3) Crowdfunding campaigns annoy people.

False—mostly! While Allen acknowledged that donor fatigue is a thing, she explained that community crowdfunding campaigns are inherently place-based, and potential donors are usually happy to hear that someone is attempting to improve their neighborhood. She also pointed out that mounting a second or third campaign following a first win means you’re making progress, which people like to see. “Repeated successes reassure them that their donation is ‘safe,’” she said.
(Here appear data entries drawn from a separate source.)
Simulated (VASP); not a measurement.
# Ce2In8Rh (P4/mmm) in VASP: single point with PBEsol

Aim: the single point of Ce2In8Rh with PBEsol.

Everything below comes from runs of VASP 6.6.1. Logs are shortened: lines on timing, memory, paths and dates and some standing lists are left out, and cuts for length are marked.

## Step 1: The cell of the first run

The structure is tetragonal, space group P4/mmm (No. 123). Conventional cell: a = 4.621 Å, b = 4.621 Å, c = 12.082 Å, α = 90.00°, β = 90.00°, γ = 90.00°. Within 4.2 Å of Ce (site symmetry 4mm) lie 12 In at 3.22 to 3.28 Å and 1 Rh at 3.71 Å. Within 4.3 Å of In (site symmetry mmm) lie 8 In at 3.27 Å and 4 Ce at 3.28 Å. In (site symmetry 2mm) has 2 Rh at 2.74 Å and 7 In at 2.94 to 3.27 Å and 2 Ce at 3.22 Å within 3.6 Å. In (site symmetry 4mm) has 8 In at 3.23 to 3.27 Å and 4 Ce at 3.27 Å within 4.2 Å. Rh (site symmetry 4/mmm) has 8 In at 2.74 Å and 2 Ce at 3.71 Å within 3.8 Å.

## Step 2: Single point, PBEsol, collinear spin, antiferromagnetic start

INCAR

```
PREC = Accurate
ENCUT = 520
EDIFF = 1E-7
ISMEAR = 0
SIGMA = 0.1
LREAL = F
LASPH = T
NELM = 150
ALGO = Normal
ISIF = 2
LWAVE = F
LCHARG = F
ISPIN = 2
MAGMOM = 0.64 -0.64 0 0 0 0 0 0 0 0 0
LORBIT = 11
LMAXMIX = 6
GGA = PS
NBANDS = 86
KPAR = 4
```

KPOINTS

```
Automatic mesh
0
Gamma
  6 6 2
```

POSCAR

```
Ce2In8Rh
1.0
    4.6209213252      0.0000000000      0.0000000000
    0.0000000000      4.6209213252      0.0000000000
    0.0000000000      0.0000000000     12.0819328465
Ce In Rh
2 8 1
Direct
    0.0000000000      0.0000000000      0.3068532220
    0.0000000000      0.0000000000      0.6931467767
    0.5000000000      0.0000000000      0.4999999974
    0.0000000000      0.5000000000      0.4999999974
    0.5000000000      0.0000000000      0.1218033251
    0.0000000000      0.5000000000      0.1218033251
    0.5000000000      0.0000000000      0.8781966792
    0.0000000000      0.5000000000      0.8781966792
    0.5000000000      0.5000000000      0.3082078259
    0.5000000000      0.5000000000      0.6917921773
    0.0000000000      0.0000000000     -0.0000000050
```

Allen presented these ioby campaigns as prime case studies:

The Ones Who Stayed: The Moore Family’s Legacy of Transforming Inner-City Indianapolis
Sew Much Love: A shelter-based creative employment program for homeless women living in North Memphis


And offered these best practices, many of which the case studies evidenced:

  • Spend time on your storytelling. People love a good video! And they love a good photo almost as much.
  • Keep your donors in the loop. Sending periodic updates on your progress lets them know how their money’s being spent and keeps donor morale up.
  • Offer “concrete” things your donors can “touch.” Invite them to celebratory events, plan work days they can participate in, send them handwritten notes of appreciation with real printed photos.
  • Involve youth. Getting children and young adults in on your project as participants, spokespeople, and volunteers sows the seeds of active community participation early. Plus, nothing sells an idea like a cute kid.
  • Team members should play to their strengths. If someone in your fundraising cohort is great at social media but is super shy in person, don’t make them knock on doors. Everyone has something to offer; capitalize on those individual aptitudes instead of trying to make a square peg fit somewhere round.
  • Share your personal story. Why did you start this campaign? What makes you care about the place or situation you’re trying to improve? We’re all drawn to specific, personal stories of purpose and passion.
  • Break a larger goal into smaller campaigns. If you want ultimately want to turn every vacant lot in your town into a community garden, try starting with a single one. This approach is faster, easier, and will impart valuable lessons to you and your whole community about what to do—and what not to do—as you scale up.


Allen pointed the audience to ioby’s 7 Habits of the Highly Effective ioby Leader for more winning tips.

During the closing Q & A period, an audience member asked if he could really just start his community crowdfunding campaign by emailing ioby with his project idea. Allen said, “Yes!”